No wonder I wound up the detached observer.

I would climb one or another of our many tall trees and spend hours at heights that now make me shudder as a parent. On the first really nice spring day, I would take a pair of binoculars and observe and record airplane flights as our local airport, in full view to the north, would come alive like a hive beaten with a stick. On other nice days I would set up as a painter at the back of the yard and produce landscapes of startling mediocrity. In fact, if not for our yard, I would probably have spent all of my time living in books and had much less to connect them with; no outer match to my inner muse.

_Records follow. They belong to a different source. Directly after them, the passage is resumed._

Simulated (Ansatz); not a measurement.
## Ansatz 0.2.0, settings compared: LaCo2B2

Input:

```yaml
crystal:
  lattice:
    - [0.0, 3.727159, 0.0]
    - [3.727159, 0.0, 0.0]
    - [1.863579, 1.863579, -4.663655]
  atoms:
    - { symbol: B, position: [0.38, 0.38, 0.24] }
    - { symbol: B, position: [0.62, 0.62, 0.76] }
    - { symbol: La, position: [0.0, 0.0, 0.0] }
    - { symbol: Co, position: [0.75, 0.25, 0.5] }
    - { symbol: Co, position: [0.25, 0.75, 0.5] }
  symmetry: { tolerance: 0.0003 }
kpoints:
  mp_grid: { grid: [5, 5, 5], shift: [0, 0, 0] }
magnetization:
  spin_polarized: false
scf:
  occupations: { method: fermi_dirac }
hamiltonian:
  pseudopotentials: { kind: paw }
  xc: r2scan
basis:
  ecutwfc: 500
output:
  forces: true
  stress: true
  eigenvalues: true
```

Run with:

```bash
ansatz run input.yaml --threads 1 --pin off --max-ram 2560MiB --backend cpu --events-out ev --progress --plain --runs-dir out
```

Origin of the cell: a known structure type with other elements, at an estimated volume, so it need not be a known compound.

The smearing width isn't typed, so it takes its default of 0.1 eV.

Subsequently, I spent much of my time in cities as culturally rich as my hometown was excitement challenged. When I started on the contemplative path, my mystical mom told me that I would begin to see the natural world differently. I was convinced I would be an urban contemplative, destined to behold the green lining of life's sidewalks.

As usual, mom was right.

Well, mostly right. I spent a month at a hermitage in Nova Scotia, and five months as a postulant in Big Sur, taking increasing notice of the God bursting at the world's every seam. I was edified by Annie Dillard, Rick Bass, Wendell Berry. I learned to sit crouched in the woods behind our place in the Poconos for 45 minutes at a time without so much as a muscle twitch, watching the woods crawl like a log that only that degree of stillness could overturn. But eventually, I found myself in that place where once-green dreams of creative attainment go to die when they wither unplucked: suburbia.

Which brings me to my yard, still mostly snow-crusted as I sit here and type on a late winter's afternoon. When we made the decision to buy a house eight years ago, I was determined that it have a good, kid-friendly yard. No pool (much to my step-daughter's chagrin), just enough space and enough flora and fauna to experience God's restless need to stay materially on the move. You might say I was shopping for a nice yard that happened to come with a house.

And eventually we found it, in a modest but mature neighborhood where the colors detonate for a couple of weeks or more each April, and again in the fall. We have an appropriately stately silver maple in the back, and a multi-personalitied Japanese maple in the front. We have a family room with two skylights that frame the moon, and French doors that make the squirrels constantly playing on our deck seem like part of the family. We've had a pair of ducks and a pair of hawks as regular visitors (not at the same time). And we've been given the greatest suburban gift of all: free lawn care courtesy of my mom.

But I enjoy our yard the most when I enjoy it with Maddie. It's just the right size with just the right amount of plant life to sustain a good game of hide and seek. It's home to a soccer field, baseball diamond, and football field, depending on current requirements and requisite imagination. It's a place to explore and to discover otherness, likeness, and a diverse array of forms - wriggling, fluttering, scampering, and still. Of the atom-smashing, tirelessly mutating creativity of God it is both sign and microcosm. Just like Maddie herself.

And she even prefers it to "The Lion King."

Whew.


- monk about town

(Contemplative dad tip for the day: With a little menu planning, the ingredients for meals early in the week can make good pizza toppings later in the week.)